This is part of a larger problem:
Prove that the sequence defined by $x_1=3$, $x_{n+1}={1\over{4-x_n}}$ converges.
I want to show that it is bounded below (by $0$ or something) and that it is decreasing, so by the Monotone Convergence Theorem it converges.
Does this seem like a valid strategy? My main concern is that I am not sure how to show the sequence is decreasing. I was thinking induction, but I don't know how to set that up for this case.
Best Answer
Claim. $x_n > x_{n+1}$ $\forall n \in \mathbb{N} = \{1, 2, \dots\}$.
Proof. For $n = 1$, $x_1 = 3$, and $x_2 = \dfrac{1}{4-3} = 1$, so clearly, $x_1 > x_2$.
Suppose for an arbitrary $k \in \mathbb{N}$ that $x_k > x_{k+1}$.
Then observe that (as long as $x_{j} \neq 4$ for all $j \in \mathbb{N}$)

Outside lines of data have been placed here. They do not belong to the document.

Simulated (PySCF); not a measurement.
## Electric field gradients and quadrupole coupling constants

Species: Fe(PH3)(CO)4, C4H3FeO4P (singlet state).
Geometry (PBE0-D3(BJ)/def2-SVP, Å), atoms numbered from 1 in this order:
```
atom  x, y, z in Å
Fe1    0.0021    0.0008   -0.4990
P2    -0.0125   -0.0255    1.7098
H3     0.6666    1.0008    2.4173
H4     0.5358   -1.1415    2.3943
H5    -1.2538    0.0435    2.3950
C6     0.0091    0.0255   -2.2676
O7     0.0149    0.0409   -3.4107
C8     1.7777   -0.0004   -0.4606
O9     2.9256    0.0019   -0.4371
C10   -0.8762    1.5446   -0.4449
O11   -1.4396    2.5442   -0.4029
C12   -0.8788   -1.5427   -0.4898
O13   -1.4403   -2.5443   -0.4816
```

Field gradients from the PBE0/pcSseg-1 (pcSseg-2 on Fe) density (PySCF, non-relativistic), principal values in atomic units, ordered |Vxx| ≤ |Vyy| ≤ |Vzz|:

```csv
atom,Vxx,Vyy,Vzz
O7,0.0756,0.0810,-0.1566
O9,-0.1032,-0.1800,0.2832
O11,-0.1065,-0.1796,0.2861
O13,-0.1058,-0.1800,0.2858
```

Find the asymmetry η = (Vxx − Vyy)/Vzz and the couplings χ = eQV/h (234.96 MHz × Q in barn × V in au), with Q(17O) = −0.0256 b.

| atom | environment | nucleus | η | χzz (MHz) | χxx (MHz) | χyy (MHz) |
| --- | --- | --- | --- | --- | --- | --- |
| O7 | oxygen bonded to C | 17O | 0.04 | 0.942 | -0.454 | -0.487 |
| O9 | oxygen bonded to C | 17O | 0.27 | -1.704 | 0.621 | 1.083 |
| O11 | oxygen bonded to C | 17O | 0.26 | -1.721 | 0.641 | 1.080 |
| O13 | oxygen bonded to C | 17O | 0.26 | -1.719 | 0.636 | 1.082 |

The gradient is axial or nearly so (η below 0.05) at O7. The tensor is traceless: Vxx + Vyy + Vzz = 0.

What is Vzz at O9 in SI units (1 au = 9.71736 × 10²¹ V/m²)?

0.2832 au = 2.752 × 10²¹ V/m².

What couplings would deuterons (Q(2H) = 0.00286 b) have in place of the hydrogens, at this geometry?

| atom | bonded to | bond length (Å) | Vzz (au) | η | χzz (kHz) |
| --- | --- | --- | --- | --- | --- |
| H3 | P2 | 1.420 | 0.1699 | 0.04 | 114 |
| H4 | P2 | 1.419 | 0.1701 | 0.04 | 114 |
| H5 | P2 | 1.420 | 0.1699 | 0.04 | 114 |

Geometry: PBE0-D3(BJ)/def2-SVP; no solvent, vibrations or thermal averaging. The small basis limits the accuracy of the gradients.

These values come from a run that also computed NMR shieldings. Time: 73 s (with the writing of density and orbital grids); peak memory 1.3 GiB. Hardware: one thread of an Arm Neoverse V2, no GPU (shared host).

$$\begin{align} x_{k} > x_{k+1}\Leftrightarrow -x_{k} < -x_{k+1} \Leftrightarrow 4-x_{k}<4-x_{k+1} \Leftrightarrow \dfrac{1}{4-x_{k}}>\dfrac{1}{4-x_{k+1}}\Leftrightarrow x_{k+1}>x_{k+2}\text{.} \end{align}$$ Hence by induction, the claim is proven.